Sunday, January 26, 2014

Hillel Foundation, the American Studies Association and Hypocrisy

 A few weeks ago, the American Studies Association (ASA) voted to boycott all Israeli scholars (I think that means no Israeli could present papers at meetings - of course, why any Israeli would be presenting papers at meetings of the American Studies Association is an open question. The ASA boycott was based, on the 'lack of effective academic freedom of Palestinian scholars and students...".  The ASA boycott was opposed by numerous organizations including the Hillel Foundation.
For some years, the Hillel Foundation (We are contributors to the Hillel Foundation), has had a policy to reject the formal participation of those who boycott Israel at official Hillel events.

Recently, one Hillel (the Swathmore campus Hillel) voted to call itself the 'open Hillel' and to allow such participation.

Supporters of the Hillel at Swathmore have accused the national Hillel foundation of being hypocritical in opposing the ASA boycott while undertaking a boycott of their own. 

For Hillel not to be hypocritical, there must be substantive difference between the two cases, and, there is.

1. The ASA policy bans all Israelis, whatever their belief, whatever their academic merit, whatever the topic of the presentation or paper. The national Hillel policy bans only individuals.

2. The ASA policy aims at a highly tangential population and seems odd on its face. After all, how many Israelis are even interested in American studies. The national Hillel policy bans a group that is much larger (a lot of anti Israel groups are on American campus).

3. The ASA policy seems to single out Israel and, in fact, their boycott policy falls under the national Hillel policy (which dates a few years before the ASA boycott). That is, the national Hillel policy mentions boycotts and those with double standards (the ASA doesn't seem to acknowledge that some groups are discriminated against other than Palestinians). 

Thus, I don't think Hillel can be fairly called hypocritical in this case.

Notwithstanding that, I personally, don't understand the national Hillel policy. It seems to me that national Hillel ought to allow, on a case by case basis, supporters of the boycott, those with double standards, etc. to address Hillel if such persons are otherwise of good will.

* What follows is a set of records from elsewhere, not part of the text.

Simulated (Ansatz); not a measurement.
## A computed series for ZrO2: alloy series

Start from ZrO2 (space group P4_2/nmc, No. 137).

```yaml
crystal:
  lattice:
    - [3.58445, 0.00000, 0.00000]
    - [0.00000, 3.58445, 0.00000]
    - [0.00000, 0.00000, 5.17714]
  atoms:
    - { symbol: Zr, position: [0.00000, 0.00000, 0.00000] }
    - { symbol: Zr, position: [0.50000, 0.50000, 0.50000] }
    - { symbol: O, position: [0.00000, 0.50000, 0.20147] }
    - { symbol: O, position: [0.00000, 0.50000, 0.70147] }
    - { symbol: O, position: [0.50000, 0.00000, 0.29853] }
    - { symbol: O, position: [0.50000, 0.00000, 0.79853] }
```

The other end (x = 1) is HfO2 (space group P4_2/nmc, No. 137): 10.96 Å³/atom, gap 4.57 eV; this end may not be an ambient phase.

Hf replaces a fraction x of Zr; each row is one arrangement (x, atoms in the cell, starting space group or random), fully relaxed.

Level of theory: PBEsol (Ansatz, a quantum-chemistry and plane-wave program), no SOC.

The open Hillel policy is here.
The national Hillel policy is here.
Information on the ASA policy is here.
A NYTimes editorial following a NYState Legislature action is here

Wednesday, January 22, 2014

You're a slease; Oh yeah, you're worse, you're a hypocrite.

The primary for the Democratic candidate for Governor of Maryland is this year. The leading candidates are Doug Gansler (left, the current Attorney General of Maryland) and Anthony Brown (right, the current Lieutenant Governor of Maryland).

Gansler implied Brown was unethical because Brown's campaign had accepted some $30k or so of donations from individuals in firms with ongoing contracts building, maintaining or managing the State Healthcare website (the Maryland health care website is arguably the third worst of the nations worst performing health care websites - Oregon and Minnesota are worst. In addition, Brown was formally tasked by Maryland Governor Martin O'Malley with leading the website effort).  Gansler does not use the word 'hypocrite' nor does he imply any criminal or civil wrong doing. He does however fail to mention that the $30k involved is below 1% of the Brown campaign funds raised so far.

Brown countered by accusing Gansler of hypocrisy because Gansler's campaign had accepted contributions from individuals in companies that do business with the State (the scale of this is unknown). 

Gansler then said that the latter contributions (that is the ones to the Gansler campaign) are less important that the former (that is the ones to Brown) because the individuals in companies that contributed to the Gansler campaign were awarded contracts based on bidding while the firms that contributed to Brown are in an ongoing effort managed by Brown. Gansler could have said (he did not) that the contributions to Brown's campaign were a type of protection racket given that many of these firms should be fired for bad work.

First up, Gansler. He didn't accuse Brown of hypocrisy. 
Next up Brown. He did accuse Gansler of hypocrisy. Gansler's defense, that is, that the two situations are dissimilar, is a reasonable one even if the dissimilarity isn't that much (by the way, Gansler's implication that all Maryland contracts awarded by bid are on the up and up is laughable - bidding language can be, and frequently is 'tilted' to produce certain results- and selection panels are easily influenced by 'hints'). 

In fact, I think that maybe the issue that Gansler was trying to emphasize was that the website that Brown was 'in charge of' isn't working.

The idea for this post came from Irwin. He had seen an article in the Baltimore Sun that reported on these issues.